Massachusetts Senate Candidates Pull Out All Stops Ahead of Election
Democrat Martha Coakley unveils new ad featuring President Obama.
Jan. 18, 2010— -- As Massachusetts voters prepare to vote Tuesday in a special election to fill the Senate seat occupied by the late Sen. Ted Kennedy for 46 years, the candidates in the high-profile fight are pulling out all the stops.
State Attorney General Martha Coakley, the Democrat, unveiled a new TV ad today featuring President Obama stumping for her in Boston Sunday.
"Every vote matters, every voice matters. We need you on Tuesday," Obama is shown saying at the rally, where, in a scramble to keep the seat, he held a last-minute pep rally for Coakley, 56, and attempted to excite the Democratic base that dominates the state.
The fight for Kennedy's old Senate seat has gone down to the wire between Coakley and Republican state Sen. Scott Brown, 50.
A longtime Democratic stronghold, Massachusetts is the last place Democrats would expect to become a battleground state. Both campaigns have spent millions of dollars in commercials, and volunteers have made hundreds of thousands of phone calls, and have come from as far away as Walla Walla, Wash. But the race is bigger than just Massachusetts. At stake is the president's health care reform initiative.
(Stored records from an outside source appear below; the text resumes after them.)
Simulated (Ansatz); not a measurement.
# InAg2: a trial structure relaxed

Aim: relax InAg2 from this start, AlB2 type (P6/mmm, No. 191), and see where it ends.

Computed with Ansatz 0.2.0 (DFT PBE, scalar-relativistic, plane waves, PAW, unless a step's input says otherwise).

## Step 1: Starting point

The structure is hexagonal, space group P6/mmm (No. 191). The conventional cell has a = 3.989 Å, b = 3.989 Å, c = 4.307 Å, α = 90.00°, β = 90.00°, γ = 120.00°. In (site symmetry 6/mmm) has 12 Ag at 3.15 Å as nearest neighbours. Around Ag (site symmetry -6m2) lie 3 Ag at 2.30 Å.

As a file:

If the special election Tuesday goes to Brown, Senate Democrats will lose the filibuster-proof 60-seat majority they currently enjoy. They need 60 votes to pass a health care bill and other Democratic priorities over Republican objections.
Brown, a lawyer and former model, has vowed to vote against health care overhaul if he is elected.
"As the 41st senator I can at least allow them to, you know, maybe look at things a little differently," Brown told ABC News in an interview.
Today Coakley invoked the memory of civil rights leader Martin Luther King Jr. to make her pitch.
"If Dr. King were here today, he'd be standing with us," she said. "And I know that he would be standing with us on the front line for health care, not as a privilege but as a right."